Essaouira is an outstanding and well-preserved example of a late 18th-century European fortified seaport town translated to a North African context. With the opening up of Morocco to the rest of the world in the later 17th century, the town was laid out by a French architect who had been profoundly influenced by the work of Vauban at Saint-Malo. It has retained its European appearance to a substantial extent.

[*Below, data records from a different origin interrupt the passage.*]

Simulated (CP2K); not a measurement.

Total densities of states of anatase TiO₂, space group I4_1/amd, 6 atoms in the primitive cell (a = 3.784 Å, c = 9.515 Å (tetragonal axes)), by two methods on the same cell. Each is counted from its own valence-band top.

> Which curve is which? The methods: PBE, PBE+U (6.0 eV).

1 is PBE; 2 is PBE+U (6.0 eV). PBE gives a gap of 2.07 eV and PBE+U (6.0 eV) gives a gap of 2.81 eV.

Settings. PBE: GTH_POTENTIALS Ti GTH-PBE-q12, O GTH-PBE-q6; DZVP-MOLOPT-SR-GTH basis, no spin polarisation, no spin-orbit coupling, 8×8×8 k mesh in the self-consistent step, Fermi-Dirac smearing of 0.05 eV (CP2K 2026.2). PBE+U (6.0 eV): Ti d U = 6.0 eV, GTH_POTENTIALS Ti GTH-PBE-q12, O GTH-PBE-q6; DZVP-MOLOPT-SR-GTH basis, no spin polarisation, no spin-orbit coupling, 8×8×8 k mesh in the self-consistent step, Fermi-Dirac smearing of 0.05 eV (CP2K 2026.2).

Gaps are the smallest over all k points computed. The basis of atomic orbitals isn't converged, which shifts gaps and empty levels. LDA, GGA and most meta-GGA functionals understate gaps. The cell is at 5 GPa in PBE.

Since its foundation in the 18th century and until the beginning of the 20th century, Essaouira has played a fundamental role as an international trading port between Morocco and the rest of the world. A number of consulates and traders from different countries were established there. Essaouira is a leading example of building inspired by European architecture, a town unique by virtue of its design: it was created in conformity with a predetermined plan, the Cornut plan. Since the beginning, the medina of Essaouira has been a major place for the peaceable coming together of the architectural and town-planning models of Europe and of Morocco itself. In this way a symbiosis was achieved between building techniques from Morocco and elsewhere that gave birth to some unique architectural masterpieces: the Sqalas of the port and of the medina, the Bab Marrakesh bastion, the water gate, mosques, synagogues, churches, etc.

Archaeological excavations have shown that the site of Essaouira was originally a Phoenician trading settlement, followed by Cretans, Greeks and Romans. The earlier name of Mogador derives from Migdol, meaning a small fort. In 1506 it was to become the site of a Portuguese fortress, but this was abandoned soon after.

The present town dates from 1765, when the Alawite Sultan Sidi Mohamed ben Abdellah decided to build a port that would open Morocco up to the outside world and assist in developing commercial relations with Europe. He sought the help of Nicholas Théodore Cornut, a surveyor specialist in military fortifications from Avignon, who was strongly influenced by Vauban's defences at Saint-Malo. He partially dismantled the Portuguese fortress to build an esplanade with a row of cannons. The entire town was enclosed by a defensive wall on the Vauban model. In order to control maritime trade, he closed the southern coast to European traders, obliging the European consuls at Safi, Agadir and Rabat to move to Mogador, where all southern mercantile activities were concentrated. The new port became one of the country's main commercial centres;it was called the 'port of Timbuktu' as it was the destination of caravans bringing a variety of products (including slaves) from black Africa. The town was made up of three separate districts. The kasbah comprised the old administrative district. The medina was crossed by two main axial streets, one running from Bab Doukalla to the harbour and the other from Bab Marrakesh to the sea. At their intersection there were four markets, for fish, spices, grain and general goods respectively.

The Mellah is the Jewish quarter;it played a very important role in the history of the town, as the sultan made use of this community to establish relations with Europe and to organize commercial activities with them. The main features of the town are: the ramparts, most of the northern section of which survives;the town gates, especially the ornamental Sea Gate (1170-71);the bastions and forts (borjs ), especially the Sqala of the Port and the Sqala of the Medina and the Bastion of Bab Marrakesh;the kasbah , which was originally the seat of power and the military garrison, and is now integrated into the town proper;the Mellah (Jewish quarter), which retains many of its original special features;the prison, located on the offshore island (now a refuge for rare birds, such as hawks);the many mosques, in a characteristic style, and especially the mosques of the Casbah and Ben Yossef;the synagogues (in particular the 19th-century synagogue of Simon Attias), which preserve the dynamism of the Jewish inhabitants;the late 18th-century Portuguese church;the Dar-Sultan (old Royal Palace);and the very attractive private houses.